I used COREL draw, these days Rhino CAD plus an A1 inkjet.

Yes, it will cost 2 grand to get that lot together, but should save you

5 grand in architects fees.

And it will save a LOT more if you can draw up pretty diagrams for the electricians and the plumbers showing pipe/wire runs: with 3D CAD you can even make sure the buggers will fit into the walls.
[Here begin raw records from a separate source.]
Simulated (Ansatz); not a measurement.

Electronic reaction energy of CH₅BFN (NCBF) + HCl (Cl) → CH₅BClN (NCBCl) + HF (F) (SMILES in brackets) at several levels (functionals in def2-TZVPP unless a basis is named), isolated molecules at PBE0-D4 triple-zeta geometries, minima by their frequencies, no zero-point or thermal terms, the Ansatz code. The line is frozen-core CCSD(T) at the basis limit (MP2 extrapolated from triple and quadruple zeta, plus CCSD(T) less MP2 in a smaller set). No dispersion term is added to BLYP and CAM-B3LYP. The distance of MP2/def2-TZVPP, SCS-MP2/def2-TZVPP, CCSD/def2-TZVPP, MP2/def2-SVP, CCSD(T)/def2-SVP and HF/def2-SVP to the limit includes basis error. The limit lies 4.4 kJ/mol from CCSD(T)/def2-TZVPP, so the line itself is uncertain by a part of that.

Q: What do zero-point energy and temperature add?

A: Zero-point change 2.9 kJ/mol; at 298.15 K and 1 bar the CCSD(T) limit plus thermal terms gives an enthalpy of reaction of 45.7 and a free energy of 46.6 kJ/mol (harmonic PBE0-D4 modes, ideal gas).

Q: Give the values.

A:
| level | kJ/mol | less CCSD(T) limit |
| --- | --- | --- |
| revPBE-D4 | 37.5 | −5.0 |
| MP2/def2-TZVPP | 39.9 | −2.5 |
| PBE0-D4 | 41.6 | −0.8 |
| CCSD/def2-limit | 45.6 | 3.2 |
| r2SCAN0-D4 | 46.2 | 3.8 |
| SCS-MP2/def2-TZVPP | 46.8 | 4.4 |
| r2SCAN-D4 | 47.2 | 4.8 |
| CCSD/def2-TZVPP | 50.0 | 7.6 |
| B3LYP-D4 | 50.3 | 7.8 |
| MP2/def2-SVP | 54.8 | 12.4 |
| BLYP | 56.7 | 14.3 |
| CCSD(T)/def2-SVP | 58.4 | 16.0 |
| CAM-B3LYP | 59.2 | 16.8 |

STRONGLY suggest satellite cabling and CAT5 cabling into EVERY room ending up in a massive area in the loft where you can patch. Even if you do wi fi etc, it still helps to be able to put a wifi point IN THE ROOM on the end of a cable, rather than relying on crap propagation through foil backed plasterboard etc.

Also plan drains carefully. You can never have too many drains..you can move a bath. shower, sink or a basin, but bogs are a bastard to relocate.It may take you three days to draw something up, BUT if it saves three men three days because the job is well thought out its a decent time /cash tradeoff.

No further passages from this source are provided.